Zoom Linux SDK V5.16.10 - Mapping Raw Streams

Zoom Meeting SDK for Linux V5.16.10

I am accessing raw audio and video streams using StartRawRecording() and receiving the raw data frames as well. I have a couple of questions regarding the mapping of Audio and Video data.

  1. Does Zoom provide a complete recording of all the users in the meeting? (Using Local Recording? )
  2. If not, Can we map the raw audio and video streams that we are getting from the SDK?

@striver.strikes could you elaborate what you meant by “Complete recording”?

By complete recording, I mean audio and video recordings of all the participants in the meeting.
Just like in raw recording where we get the video and audio streams for all the participants, I want to access the recordings of all the participants after the meeting has ended without managing the individual user streams.

@striver.strikes ,

For Audio, you can choose to either get the

  • mixed channel (everyone speaking), or
  • individual channel (each user’s audio).

For Video, you can only get

  • individual channel (each user’s video)

In summary for audio, you can just get mixed channel, but for video, you will need to get every user’s video one by one.

For

Individual Audio

  • There is a userID associated with individual channel

Individual Video

  • You will need to subscribe to the user’s video by userID

I am getting individual streams for both audio and video for each user. The issue I face is mapping audio and video on my end. The timestamps for both renderers might vary. For example: My camera might be ON but the mic is OFF so I’m getting the video stream but not the audio stream and vice versa.
Preparing a final video for each user becomes difficult when this happens.
So my question to you is:

  1. How can we map audio stream + video stream for each user such that they fit in perfectly (A final MP4 should be generated at the end where audio sits over video and if the screen is OFF we get a black screen)
  2. Again, does Zoom provide a recording of all participants post-meeting, is there a way to do so?

@striver.strikes

  1. How can we map audio stream + video stream for each user such that they fit in perfectly (A final MP4 should be generated at the end where audio sits over video and if the screen is OFF we get a black screen)

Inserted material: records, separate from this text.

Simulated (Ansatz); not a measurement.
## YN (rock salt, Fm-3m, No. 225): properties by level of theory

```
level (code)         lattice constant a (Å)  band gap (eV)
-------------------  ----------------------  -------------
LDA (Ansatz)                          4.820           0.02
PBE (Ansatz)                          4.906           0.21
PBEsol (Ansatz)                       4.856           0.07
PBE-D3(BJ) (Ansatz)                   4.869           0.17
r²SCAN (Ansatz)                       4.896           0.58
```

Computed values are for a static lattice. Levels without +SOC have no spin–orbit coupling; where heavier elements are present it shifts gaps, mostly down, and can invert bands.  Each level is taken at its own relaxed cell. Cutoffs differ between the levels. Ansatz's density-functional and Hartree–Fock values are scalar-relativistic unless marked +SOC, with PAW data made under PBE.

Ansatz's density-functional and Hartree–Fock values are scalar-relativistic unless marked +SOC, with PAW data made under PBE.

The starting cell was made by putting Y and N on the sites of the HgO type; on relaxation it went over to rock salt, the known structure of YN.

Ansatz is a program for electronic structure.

I would propose using some libraries such as FFMPEG which would by default use black frames when there is no raw video received. The same goes for the audio track in the same MP4 file which FFMPEG will output. When there is no raw audio received, there will be silence.

  1. Again, does Zoom provide a recording of all participants post-meeting, is there a way
    to do so?

Without using raw stream, you can use the Video SDK Cloud Recording feature.

@striver.strikes, we use the Linux SDK extensively to power our meeting bots, and this is something we’ve encountered before.

It is pretty complicated to stitch together a composite video from the separate video and audio streams provided by the SDK. @chunsiong.zoom is correct that you can use a library such as FFMPEG to produce a composite video. The high level approach for video would be to:

  1. Keep track of when each participant’s stream starts and stops.
  2. Use a library such as FFMPEG to pad each individual stream to be the length of the full meeting
  3. Use a library such as FFMPEG to composite the individual streams into a combined view showing everyone’s video, and screen share if enabled.

For audio, the approach would be similar:

  1. You’d need to keep track of when each person’s audio stream started or stopped
  2. Pad the audio streams to be the same length as the full meeting, which aligns them with the video
  3. Either mix together the separate audio streams into a single audio stream to put into an MP4, or if you’re looking to analyze the audio (e.g. transcription), you can analyze each speaker separately for increased accuracy.

If you want to get a recording of all participants without all this processing, you have 2 options

Option 1

Ask your users to record to the cloud on Zoom, then pull the recording from their Zoom cloud storage using the Zoom cloud API.

Option 2

Use Recall.ai . It’s an API for meeting bots to get the raw audio/video from meetings + output video/audio without you needing to spend months to build, scale and maintain these bots.

Let me know if you have any questions!

I would propose using some libraries such as FFMPEG which would by default use black frames when there is no raw video received. The same goes for the audio track in the same MP4 file which FFMPEG will output. When there is no raw audio received, there will be silence.

FFMPEG library requires some info for processing data(raw audio and raw video) like bit rate, frame rate, etc

Do you know how can we convert char* data that we receive OnDataReceived fn to mp3 and mp4 formats using ffmpeg library

@nandakishor2010608 the format is 16bit PCM, mono channel, 32000hz sample.

The use of ffmpeg is beyond the support scope of this forum.

What is the format of video raw data and what is the difference between YUVRawDataI420->GetBuffer() and YUVRawDataI420->GetYBuffer(),u and v

is buffer same as ybuffer+ubuffer+vbuffer
?

Yes @nandakishor2010608 , you’re absolutely correct.

GetBuffer() just gets the ybuffer, ubuffer, and vbuffer concatenated together.

GetYBuffer(), GetUBuffer(), and GetVBuffer() provides the corresponding buffers individually.

Let me know if there’s anything else I can do to help!